Wednesday, October 12, 2016

Nothing Comes Out: Art as Emotional Release

People grieve in so many different ways. My husband just goes quiet. My sister explodes into a firework of love and tears and fury. My other sister calculates and completes tasks. She gets stuff done. My brother hides away behind a straight posture and generous smile. I paint and write.

My Dad died last year, and my mother (who divorced him when I was a baby) suggested I paint flowers. Seriously. I tried. Her thinking was that it would help me recover some joy. But joy is not me. Well not these days, anyway. So I've gone back to painting songs. And the first one that came out was silence.

Traumatic would be a fun word to describe many of my childhood memories. I used to have this dream all the time (all the time meaning recurring every few weeks from early childhood until after I had my own children) where someone I loved was being killed and I was screaming for help -- but nothing came out. I would wake up full of a adrenaline and with a weight in my chest that was hard to relieve. The unheard scream is a kind of static that imprisons the fear in my lungs and drowns me. I'm tired of painting flowers with this scream caught inside me, so I guess my art is changing, now. Enough of trying to stage other people's faces and voices in my work, though I still value that and am sure I'll get back to it. It's time for me to put my own voice on the canvas, now.

Goodbye silent scream. Hello Emily's voice.

Monday, January 18, 2016

The Importance of Printmaking

I am a printmaker. It's one of the things I'm proud to say about myself. Printmaking is not just a craft, but a way of looking at the world. And one of my life's greatest delights is when I can share this craft and lens with others. Today I was fortunate to have the opportunity to share it with a bunch of kids.

How to make a simple dry-point intaglio print:


First scrape down and round off the edges of your plate. Then plan your work with a permanent marker on the plate.

Then use an etching scribe to scratch the design into the plate. We used acrylic plates first.

Then we used zinc for the second round of prints. The scribe cuts a groove into the surface that has a burr on one side (and sometimes on both sides). This groove will hold the ink during printing.

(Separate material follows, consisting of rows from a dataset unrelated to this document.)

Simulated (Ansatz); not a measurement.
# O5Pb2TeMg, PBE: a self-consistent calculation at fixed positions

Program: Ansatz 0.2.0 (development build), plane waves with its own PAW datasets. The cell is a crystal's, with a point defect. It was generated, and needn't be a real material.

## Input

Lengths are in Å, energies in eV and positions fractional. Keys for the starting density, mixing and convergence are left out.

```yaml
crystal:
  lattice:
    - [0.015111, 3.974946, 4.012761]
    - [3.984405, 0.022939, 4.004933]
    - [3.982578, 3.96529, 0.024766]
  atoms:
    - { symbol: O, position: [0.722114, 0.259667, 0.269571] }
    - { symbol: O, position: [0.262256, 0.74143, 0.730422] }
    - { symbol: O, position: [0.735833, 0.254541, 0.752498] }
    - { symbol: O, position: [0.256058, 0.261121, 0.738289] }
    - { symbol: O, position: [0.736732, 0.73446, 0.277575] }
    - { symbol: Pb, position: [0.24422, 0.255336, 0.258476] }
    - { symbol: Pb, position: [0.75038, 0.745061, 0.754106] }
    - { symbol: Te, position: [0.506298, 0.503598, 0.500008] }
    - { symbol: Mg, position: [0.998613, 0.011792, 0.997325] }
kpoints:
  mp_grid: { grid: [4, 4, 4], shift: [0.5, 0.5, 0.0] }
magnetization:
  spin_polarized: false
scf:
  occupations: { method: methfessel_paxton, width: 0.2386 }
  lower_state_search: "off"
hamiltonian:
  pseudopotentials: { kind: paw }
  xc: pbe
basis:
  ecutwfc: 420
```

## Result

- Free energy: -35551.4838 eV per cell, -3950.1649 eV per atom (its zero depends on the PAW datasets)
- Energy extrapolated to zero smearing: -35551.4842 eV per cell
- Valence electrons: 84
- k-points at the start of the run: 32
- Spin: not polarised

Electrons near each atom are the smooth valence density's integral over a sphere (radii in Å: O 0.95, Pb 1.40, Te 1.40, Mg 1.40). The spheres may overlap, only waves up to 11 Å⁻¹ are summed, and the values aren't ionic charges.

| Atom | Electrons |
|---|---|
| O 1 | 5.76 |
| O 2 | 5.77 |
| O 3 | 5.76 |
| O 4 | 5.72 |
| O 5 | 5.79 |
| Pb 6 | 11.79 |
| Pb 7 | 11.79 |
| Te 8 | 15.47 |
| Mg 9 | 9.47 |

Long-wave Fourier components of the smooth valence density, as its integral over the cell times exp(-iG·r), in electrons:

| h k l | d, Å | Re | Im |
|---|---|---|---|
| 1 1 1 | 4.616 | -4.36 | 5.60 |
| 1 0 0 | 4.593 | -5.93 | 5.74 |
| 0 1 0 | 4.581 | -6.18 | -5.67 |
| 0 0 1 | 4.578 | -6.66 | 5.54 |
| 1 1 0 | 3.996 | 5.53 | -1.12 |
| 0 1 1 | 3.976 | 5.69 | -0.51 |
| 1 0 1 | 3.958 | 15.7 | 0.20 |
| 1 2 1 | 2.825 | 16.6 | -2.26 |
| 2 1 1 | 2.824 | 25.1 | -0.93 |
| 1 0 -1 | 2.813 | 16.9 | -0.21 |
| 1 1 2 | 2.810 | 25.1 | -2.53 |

When the plate is run through the press, the wet paper is pressed into all the grooves, and around the plate, giving a noticeable relief to the print. We can take advantage of this by carving the plate to form an interesting 3-D effect when it's printed.

When using only lines for depth of colour, texture, and form, it can take a very long time to get the whole plate finished.

Some scribes are easier to create deeper lines with, but in the end inking is as much or perhaps even more important to the outcome of the print than the lines themselves.

Ahhh... ink. Thick and sticky, it needs to be mixed well on the glass plate using little cardboard paddles. I don't have a photo of the paper, but generally when we start inking a small plate is a good time to start soaking the thick, fibrous intaglio paper. This ensures that the pulp of the paper will be moveable and will push well into all the crannies of the plate.

Then the ink is wiped onto and rubbed into the etching plates.

Using a smooth paper, we then have to wipe all extraneous ink off the plate! Technically, all the lines (grooves) should hold the ink while it wipes relatively cleanly from the smooth upper surface. However, the wiping can be tweaked in many different ways to allow for a lot of rich moody tones and layers of depth.

Finally, the wiped plate is laid on the press bed, hands washed (for the umpteenth time in this process!), the wet paper laid carefully over the plate, and then a sheet of newsprint and three layers of wool felt. And then we slowly and steadily run it through the tightly-wound press.

And this is what it's all for! That moment when we peel back the paper and discover what we've created!! No two prints are entirely alike, and every time we peel back the paper it feels a bit like a gift.


Between 2-hour-long sessions of intaglio practice, we went out for a very wet rainforest picnic, and to see if we could find some nature-made prints. We found our own footprints, first, then the print left by lichen that has fallen off a tree. We found the hole in the ground left by an uprooted tree, and even an owl pellet! We decided it qualified because, like all prints, it's a mark left by something departed - an impression of the past and a clue about past events.

owl pellet

Prints often have a feeling of melancholy, because of the inherent absence or loss involved in their making. We breathed on the studio windows and made prints of our faces in the steam. They were gone by the end of the day. It's good to think about prints; about the impression we leave upon the world and the impact we have. Prints speak also about memory. They remind us that the impression is not always the same as the original. And like memory, every retelling takes on a different character; a different reality. Prints remind us of our importance in the world, of the many different and multifaceted truths, and of the relative changeability of it all.